Turnings

Monday

  • Weekend of extended late November weather suddenly reminded everyone of the true season. It’s been deep summer for so long that many turning points to autumn passed unnoticed.  Spartina grass is almost done with seeds and beginning to shade orange-brown , for example.  Some leaves have hardly had time to begin turning colors before they were ripped down by fierce winds.
  • We think of seasons by average _ a perfect summer day, a crisp fall afternoon _ but no day is truly average.  Natural cycles are determined by far more than mere temperatures, and proceed along almost heedless of how warm or cold it may be.  On the other hand, I tend to ignore everything except how warmly I must dress.  A fault in my makeup, aggravated by our technological isolation from those cycles.  No complaints, of course.

Tuesday

While walking woods, inspecting leaf,
Each flower, mushroom, bird, and beast
Looking up, I’m struck amazed
Fields, not forests, meet my gaze.
Strolling sandy shore in dreams
Lost in fantasy’s bright gleams
A splash of wet shocks thoughtful train
When did the sunshine turn to rain?
Toiling troubled on some task
All concentration focused fast
Hours speed in heedless flight
Suddenly long day is night
Compartments sharp, division tight
Twixt field and forest, day and night
By logic crisply boxed in mind

But nature blends, obscuring lines.
Wednesday

  • Not all the signs of autumn are purely natural.  This boat yard was recently an empty lot, and now is quickly filling with craft wrapped against the coming weather.  For each area filled thus on land, an empty space is left in the harbor, so that view becomes more open.  Marinas busily scrape and wash the bottoms of each vessel as it is taken from the water, covered with an accumulation of algae and barnacles.
  • Besides that, all I really need to do is look at the people, including myself.  I’ve been wearing long jeans instead of shorts for some time, usually with a sweatshirt, occasional light gloves, sometimes even a heavy jacket and wool cap.  A few die-hards will run until snow in nothing but shorts and tee-shirt, but this time of year more and more pedestrians give in and subtly wish summer goodbye as the temperature dips and a chill north wind becomes a daily presence.

Thursday

“Water looks pretty clean today,” remarked Josh when I passed him near the head of the harbor.
“It usually does clear up this time of year,” I noted, “when the algae stop blooming, I think.”
“Surprised there aren’t more oil slicks, though, with all these boats.”
“I’ve been noticing that there seems to be a lot less junk floating around as well.”
“Maybe things are getting better.”
“They say there were whales in Long Island Sound this summer.  Seals too.”
“No lobsters, though,” added Josh.
“Yeah, hard to tell.  Lots of fish, but maybe that’s just cause the ocean’s so bad with all the little plastic pieces.  Sometimes I do hope we’ve turned a corner.”
“You’re too much an optimist.”
“Hey, look at China.  It turned into one big 1960 Pittsburgh with smog and polluted rivers, but it looks like they’ll end up cleaning it up almost as fast.  The air and water is certainly better around here than it was twenty years ago.  I can dream.”
“Me, I think it’s too late, like the climate scientists say.  We’re travelers in the desert who suddenly start rationing water halfway across, but we should have been doing so from the beginning of the trip.”
“Today is nice, the water’s clear, the sky is blue.  Enjoy the day.”
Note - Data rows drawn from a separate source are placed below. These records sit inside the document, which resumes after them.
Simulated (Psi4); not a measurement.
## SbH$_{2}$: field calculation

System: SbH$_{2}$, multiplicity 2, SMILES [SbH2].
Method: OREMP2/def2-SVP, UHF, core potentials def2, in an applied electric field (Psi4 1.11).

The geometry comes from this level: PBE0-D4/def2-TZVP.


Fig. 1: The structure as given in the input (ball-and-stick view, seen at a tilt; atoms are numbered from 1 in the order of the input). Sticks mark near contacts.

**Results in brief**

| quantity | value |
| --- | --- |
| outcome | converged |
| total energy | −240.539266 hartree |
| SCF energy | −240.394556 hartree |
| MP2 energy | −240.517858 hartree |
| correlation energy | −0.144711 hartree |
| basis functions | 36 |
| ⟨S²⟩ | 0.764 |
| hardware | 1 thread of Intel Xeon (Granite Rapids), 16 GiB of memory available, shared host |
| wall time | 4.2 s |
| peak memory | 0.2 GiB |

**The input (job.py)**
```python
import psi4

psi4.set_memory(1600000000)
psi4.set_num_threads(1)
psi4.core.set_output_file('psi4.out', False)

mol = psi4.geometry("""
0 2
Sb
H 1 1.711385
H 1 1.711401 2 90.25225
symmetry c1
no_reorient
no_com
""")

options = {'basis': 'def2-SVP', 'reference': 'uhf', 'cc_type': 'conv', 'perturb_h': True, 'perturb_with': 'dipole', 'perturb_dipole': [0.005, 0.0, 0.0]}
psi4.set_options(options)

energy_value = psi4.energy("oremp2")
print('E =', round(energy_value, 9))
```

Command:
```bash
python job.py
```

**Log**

“Oh, I suppose, I suppose.  See you tomorrow.”

Friday

  • Doesn’t take keen observation to see increasing patches of color _ some brilliant _ on scattered trees.  Nor to notice that most ground plants are blending into a mélange of brittle browns.  Over the next month, seasonal cues will be increasingly obvious, some almost brutal.  Not only visual, of course, a fair amount of wind, rain, and temperature will get into the act.  And the sun _ already rising later than most people, drifting southward at an alarming pace, and setting way too early.
  • I try to enjoy each day and season as it comes, so I do not live in keen expectation nor dread of winter.   I can’t help hearing other people expressing relief that the cool air has finally arrived, or fear that snow and cold will soon block the highways.  For us, in this time, in this place, it is far less fraught than it was for our ancestors.  We don’t worry if the food supply is sufficient and has been properly preserved, we don’t measure the woodpile to be certain there are enough cords to be chopped later, we don’t anguish over the last of the fresh vegetables we will eat until next summer.  Most of us have it remarkably easy, which doesn’t keep me from complaining.  Human nature.

Saturday

  • Worries of human-induced global climate change are shrilly echoed in most media, except for anti-science purposely ignorant folks who have their own reasons for things to remain as they are.  We are assured that we are reaching tipping points, statistics of melting glaciers and rising temperatures are paraded before us, and computer models show increasingly dire outcomes.  Logically, it is hard to disagree that something is going on, possibly something bad.
  • And yet _ well there are always Cassandras and prophets of doom.  Most of them slink back down from the mountain caves when their predicted end dates come and go.  Computer models just don’t work with the vast chaos of large systems of weather and society.  Tipping points are just dramatizations of dream visions.  No computer model can give you the exact local temperature an hour from now, and it gets worse from there.
  • Extrapolations are horrible, scientists will claim, because of “black swan events” like meteors or varied output from the sun or whatever.  But there are always such events.  What would be the effect on global warming of, say, a plague carrying off eighty percent of the humans?  Historic recreations of society give no clue what we might do _ no model in 1910 could have predicted the next fifty years of war; no model in 1960 could have predicted that humans would avoid nuclear war, let alone engulf everything electronically. 
  • So, we are right to be skeptical.  And sometimes humans do change.  Our environmental awareness is better, pollution is less, resource usage per capita is stabilizing.  Amazing things seem to happen when we recognize true dangers and concentrate on them.
  • But right now, who knows?  Some even assert that global warming is holding off the return of an ice age.  And it is hard to seriously believe that changing all my lightbulbs and lowering the thermostat will make a dent in a world of war planes dropping bombs and spewing gasses from their exhaust.

Sunday

  • Sometime in the last month, this old pine slipped from dying into death.  For the entire summer that seemed inevitable, yet there was still some shock at its final loss.  Soon it will fall, or be cut down, and another scene will be replaced.
  • I always enjoyed this one tree of its type, reminding me of old Chinese ink paintings.  Layered in snowfall, standing firm against the north wind, glistening from rain, needles and cones framing lovely views.  And now _ well I have old pictures, and memories, but they slip away.  The gap between life and death spans far more than simple cessation of certain chemical processes, even for a tree clinging to the harborside.